But an expert on California open records law said that the issue shouldn’t be discussed behind closed doors, based on the limited information Nakamura gave about the meeting. The meeting agenda has yet to be released.
Terry Francke, general counsel for the open government advocates Californians Aware, said that it the school board’s plan to discuss Acle behind closed doors “doesn’t sound like it fits any of the lawful closed sessions listed in the Brown Act,” which sets forth rules for public meetings.
“There’s no litigation involving the school district as a party that is either ongoing or threatened,” he said. If Acle faces litigation, “that’s a personal liability, not one of the district.”
And Acle’s future isn’t a personnel matter, he said.
“The Brown Act expressly and emphatically states that an elected official or a member of a legislative body is not a public employee for purposes of closed personnel sessions,” Francke said. “There aren’t that many closed session authorizations. We’re not talking about collective bargaining or employee compensation. We’re not talking about real property negotiations. And that pretty well exhausts the bases for going into closed session.”

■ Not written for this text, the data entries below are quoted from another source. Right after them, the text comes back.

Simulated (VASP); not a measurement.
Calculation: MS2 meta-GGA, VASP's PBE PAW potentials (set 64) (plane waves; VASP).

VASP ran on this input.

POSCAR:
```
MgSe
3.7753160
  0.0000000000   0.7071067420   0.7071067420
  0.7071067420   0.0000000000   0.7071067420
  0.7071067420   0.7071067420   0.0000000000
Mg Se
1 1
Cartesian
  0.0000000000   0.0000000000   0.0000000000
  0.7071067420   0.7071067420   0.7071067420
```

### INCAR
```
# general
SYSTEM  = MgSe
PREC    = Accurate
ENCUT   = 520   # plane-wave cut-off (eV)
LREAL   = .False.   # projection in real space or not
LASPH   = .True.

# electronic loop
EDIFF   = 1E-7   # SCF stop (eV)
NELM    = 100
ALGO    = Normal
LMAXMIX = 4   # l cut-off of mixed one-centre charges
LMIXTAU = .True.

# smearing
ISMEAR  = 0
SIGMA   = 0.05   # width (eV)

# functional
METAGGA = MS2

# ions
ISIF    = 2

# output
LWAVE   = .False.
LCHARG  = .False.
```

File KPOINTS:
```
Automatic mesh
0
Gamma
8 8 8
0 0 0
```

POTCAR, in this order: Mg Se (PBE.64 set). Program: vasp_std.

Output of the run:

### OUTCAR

Nakamura said she couldn’t comment on why the meeting was closed, but said the board had conferred with its legal counsel, Jose Gonzales, before deciding to hold a closed meeting. Gonzales was on vacation and unavailable for comment today.
But school district staffers looking at a tentative version of the meeting agenda said a Government Code section that allows closed meetings when an agency is deciding whether to initiate litigation would apply. What lawsuit they might file isn’t clear.
Acle’s ethics violations stem from an unsuccessful City Council run, not his campaign for school board.